I would just think they are adorable! I think people should realize we are all the same no matter what.

Rebecca @ My Girlish Whims said...

I'd see cuteness! lol love the hair on your little one in that picture. such cute little curls

Suzzie Vehrs said...

Your kids are so cute. That's what I would think if I saw you and them on the street. And you are right, God did make them perfect :)

Bevin @ allisbright.com said...

I agree with Jacqueline. They look mixed, but probably still some of the most gorgeous kids I have seen. And I don't think it should matter what color you are. =D

Jessica said...

I would think Hispanic, I also asked my husband and he said hispanic also. Your boys are beautiful and he are doing a great job raising them.
My hubby was also VERY interested in the fact that I follow someone that's husband is a pro basket ball player!
Now he thinks my blog reading maybe interesting!!!HaHaHa

Macey said...

I would think Peurto Rican or something.
They are a beautiful "shade" of caramel and I wanna eat em up! The most beautiful people in the world are a mix of more than one race. :)

Jennifer said...

I'd see little hunkies!! :)

Grammy Goodwill said...

To answer your first question, after 28 years in education, if someone asked me, I would think your boys were mixed. However, that wouldn't be the first thing I noticed. I would notice how they act. (Think school teacher!) I love the idea of being brown (not black - she is so right about that - where did black come from?) or tan. Kids will work out everything if given a chance and no adult interference.

Melissa said...

I would not think black or white, just beautiful!
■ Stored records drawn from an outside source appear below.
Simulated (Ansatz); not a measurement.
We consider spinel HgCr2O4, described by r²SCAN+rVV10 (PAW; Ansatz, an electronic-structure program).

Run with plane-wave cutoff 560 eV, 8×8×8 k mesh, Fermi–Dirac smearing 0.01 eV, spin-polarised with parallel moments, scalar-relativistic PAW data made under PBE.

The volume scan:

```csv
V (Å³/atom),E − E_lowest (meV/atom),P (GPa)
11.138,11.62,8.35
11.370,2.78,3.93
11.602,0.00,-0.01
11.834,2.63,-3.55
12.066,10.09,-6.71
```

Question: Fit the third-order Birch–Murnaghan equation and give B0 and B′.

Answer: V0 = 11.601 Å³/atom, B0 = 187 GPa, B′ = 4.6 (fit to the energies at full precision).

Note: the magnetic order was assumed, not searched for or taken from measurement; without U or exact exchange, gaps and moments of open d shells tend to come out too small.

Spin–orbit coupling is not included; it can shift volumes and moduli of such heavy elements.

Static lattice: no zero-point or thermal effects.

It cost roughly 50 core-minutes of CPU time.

A very similar story happened to me about three years ago. Some new neighbors were moving in and they came over to introduce themselves to me. My son was riding his bike around and one of them said to me, "who does the little black boy belong to?"

Ummmm....ME!! The other thing I get A LOT, is "Oh, is he adopted?"

*sigh*

Great post!

Unknown said...

Hi Natalia,
My mother used to get strangers coming up to her and asking if she was our nanny ... some also accused her of kidnapping. That could not have been easy.

It's because my mother is Chinese and we all look like my Indian Dad.

Because of this - I totally get where you're coming from.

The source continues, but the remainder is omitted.